LogisticRegression-ANN

Introduction

Using Logistic Regression and Artificial Neural Networks, we aim to classify clothes in the fasion-MNIST dataset. All models and optimization methods employed in this project were implemented from scratch.

The main activites to be delivered were stated by our professor as follows:

Activities Needed

Perform Logistic Regression as the baseline (first solution) to learn the 10 classes in the dataset. Use one-vs-all strategy to build a classification model. Keep in mind that you should obtain 10 classification models.
Perform Multinomial Logistic Regression (i.e., Softmax regression). It is a generalization of Logistic Regression to the case where we want to handle multiple lasses. What are the conclusions?
Move on to Neural Networks, using one hidden layer. You should implement your solution.
Extend your Neural Network to two hidden layers. Try different activation functions. Does the performance improve?
Pick your best model and plot the confusion matrix in the test set. What are the conclusions?
Prepare a 4-page (max.) report with all your findings. It is UP TO YOU to convince the reader that you are proficient on Logistic Regression and Neural Network, and the choices it entails.

Code Structure

NN Module containing the Neural Network implementation alongside with its helpers.
data Directory containing the target dataset Fasion Mnist.
notebooks The experiments and tests for the code are all builtin upon using jupyter notebooks in this directory.
SGD This module has the implementation of the Logistic Regresion and the Multinomial Logistic Regression.
helper In the module there helper functions to read the mnist data format, work with datasets and evaluate the algorithms.

Requirements

$ pip install -r requirements.txt --user

backcall==0.1.0
cycler==0.10.0
decorator==4.3.0
ipykernel==4.9.0
ipython==6.5.0
ipython-genutils==0.2.0
jedi==0.12.1
jupyter-client==5.2.3
jupyter-core==4.4.0
kiwisolver==1.0.1
matplotlib==2.2.3
numpy==1.15.1
pandas==0.23.4
parso==0.3.1
pexpect==4.6.0
pickleshare==0.7.4
prompt-toolkit==1.0.15
ptyprocess==0.6.0
pycurl==7.43.0
Pygments==2.2.0
pygobject==3.20.0
pyparsing==2.2.0
python-apt==1.1.0b1
python-dateutil==2.7.3
pytz==2018.5
pyzmq==17.1.2
scikit-learn==0.19.2
scipy==1.1.0
simplegeneric==0.8.1
six==1.11.0
sklearn==0.0
tornado==5.1
traitlets==4.3.2
wcwidth==0.1.7

Experiments and Reproduction

The experiments are all listed inside the ./notebooks directory and will describe bellow.

Logistic Regression

Compute the best hyperparameters (learning rate and number of iterations) using a K-Fold Cross Validation Grid Search, with k = 5.
Divide the Training set into Train and Validation using a constant random state (42) for future comparison.
Train the model and test is with the Validation set.

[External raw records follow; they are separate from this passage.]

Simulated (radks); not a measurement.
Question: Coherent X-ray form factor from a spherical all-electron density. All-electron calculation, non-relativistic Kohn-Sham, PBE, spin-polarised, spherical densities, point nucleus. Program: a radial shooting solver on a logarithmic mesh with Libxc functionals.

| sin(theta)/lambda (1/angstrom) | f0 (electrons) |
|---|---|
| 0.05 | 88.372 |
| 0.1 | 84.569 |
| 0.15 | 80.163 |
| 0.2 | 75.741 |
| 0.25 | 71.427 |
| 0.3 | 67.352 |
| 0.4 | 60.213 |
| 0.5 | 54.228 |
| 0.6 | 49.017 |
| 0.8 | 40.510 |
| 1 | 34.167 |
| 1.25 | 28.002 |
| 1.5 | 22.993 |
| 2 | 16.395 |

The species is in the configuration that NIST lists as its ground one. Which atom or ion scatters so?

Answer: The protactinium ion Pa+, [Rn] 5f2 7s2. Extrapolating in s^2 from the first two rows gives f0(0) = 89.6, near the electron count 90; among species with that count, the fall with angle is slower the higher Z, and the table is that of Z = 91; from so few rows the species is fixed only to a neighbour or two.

Multinomial Logistic Regression

The experiments for this method is really similar to the previous one.

Compute the best hyperparameters (learning rate and number of iterations) using a K-Fold Cross Validation Grid Search, with k = 5.
Divide the Training set into Train and Validation using a constant random state (42) for future comparison.
Train the model and test is with the Validation set.

ANN

Given the time to train and implement the methods we are using a 80% train 20% validation protocol.
Fixating values for Learning Rate at low ranges such as 0.0001, which should take longer to converge but must take to a local minima.
Testing 1, 2 and 3 hidden layer neural network architectures.
Test with 3 activation functions and 2 loss functions.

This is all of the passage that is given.